AP19576369 « Increasing the strength and operational properties of austenitic chromium-nickel steel wire by thermomechanical treatment»

1) Volokitina Irina Evgenyevna – PhD, Professor of the Department of Metallurgy and Materials Science, project manager.

Scopus ID: 55902810800  

ResearcherID: G-4526-2018  

https://orcid.org/0000-0002-2190-5672

2) Volokitin Andrey Valeryevich – PhD, Associate Professor of the Department of Metal Forming, senior researcher.

Scopus ID: 56524247500  

ResearcherID: U-8580-2018

https://orcid.org/0000-0002-0886-3578

3) Panin Evgeny Alexandrovich – PhD, Professor of the Department “Metalworking by pressure”, senior researcher.

Scopus ID: 55903153300  

ResearcherID: B-7581-2015 

https://orcid.org/0000-0001-6830-0630

4) Fedorova Tatyana Dmitrievna – Master’s degree, researcher.

Scopus ID: 57222628232.

5) Lavrinyuk Dmitry Nikolaevich – master of the thermal department of LPC-2 of Karmet JSC, junior researcher.

Scopus ID: 57223636463

6) Zhumanazarova Gulnura Mustafayevna -doctoral student in the specialty “Materials Science”, junior researcher.

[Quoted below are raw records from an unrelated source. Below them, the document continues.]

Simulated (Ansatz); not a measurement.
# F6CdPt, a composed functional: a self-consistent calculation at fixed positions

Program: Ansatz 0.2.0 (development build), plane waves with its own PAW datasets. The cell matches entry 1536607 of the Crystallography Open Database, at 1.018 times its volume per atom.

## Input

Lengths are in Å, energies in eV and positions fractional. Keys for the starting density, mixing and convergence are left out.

The results of scientific research will be published at least in 3 (three) articles and (or) reviews in peer-reviewed scientific journals indexed in the Science Citation Index Expanded database Web of Science and (or) having the CiteScore percentile in the Scopus database at least 35 (thirty-five). In addition, 1 (one) article will be published in a peer-reviewed foreign or domestic publication recommended by Committee for Quality Assurance in Education and Science (CQAES) of the Ministry of Education and Science of the Republic of Kazakhstan. Research results will be presented at International European conferences in Bulgaria, Poland or other international conferences abroad, as well as at international conferences in Russia, Belarus and Kazakhstan. Based on achieved results the application for useful model patent of the Republic of Kazakhstan will be applied.

The project results will be new, scientifically grounded knowledge about new developed innovative combined process of thermo-mechanical metastable austenitic stainless steels treatment, allowing to obtain long wire with ultrafine grain structure and increased level of mechanical and operational properties. Recommendations will be developed for implementation of stainless wire thermomechanical processing new method with improved performance properties. In case of further development and industry implementation of metastable austenitic stainless steel wire thermomechanical processing innovative combined technology within this project, it is possible to create innovative production and new jobs.

Obtained experimental project results about γ-α transformation in metastable austenitic stainless steels during drawing at cryogenic temperatures will allow to develop and supplement existing knowledge about the mechanism of polymorphic transformation in steels and can be used in lectures for the theory of heat treatment and phase transformations in metals. In addition, obtained data will be used in relevant direction and specialization bachelors, masters and PhD students training. Obtained research results will be used by Bachelors, Masters and PhD students in educational process and in their research towards obtaining materials with unique or increased level of physical-mechanical properties.

1) An analytical review of scientific, technical and patent literature on methods and technologies for producing wire with increased operational and mechanical characteristics has been conducted. Based on this review, a new thermomechanical treatment of stainless wire has been developed. The fundamental difference between our solution and the known technological solutions for obtaining long-length products from metastable austenitic steels in a continuous manner is cryogenic cooling immediately after the drawing process for the complete transition of the austenitic structure to martensite. Additional hardening will also be achieved using the post-deformation aging stage, which will reduce the number of softening thermal treatments during wire production and thereby reduce the cost of wire.

2) A theoretical study of the factors influencing the martensitic transformation has been carried out. Such factors as: chemical composition, initial grain size, deformation temperature, type of deformation and stress-strain state, deformation rate are investigated. As well as the effect of martensitic transformation on the mechanical properties of steel.

3) To implement the combined innovative thermomechanical processing of wire at the university’s drawing mill, a design of a reservoir chamber for cryogenic cooling of wire immediately after the drawing process has been developed. The wire forming process is the same as when deformed at room temperature. The pointed end of the wire is inserted into the fiber, after which it is passed through an empty tank chamber, in which cryogenic cooling is carried out. This tank chamber is installed in the mill line immediately behind the fiber holder. Then the end of the wire is fixed to the drum of the drawing mill and wound onto the drum. When the drawing mill reaches the working deformation rate, the tank chamber is filled with liquid nitrogen. The tank chamber is equipped with a recirculating nitrogen supply system.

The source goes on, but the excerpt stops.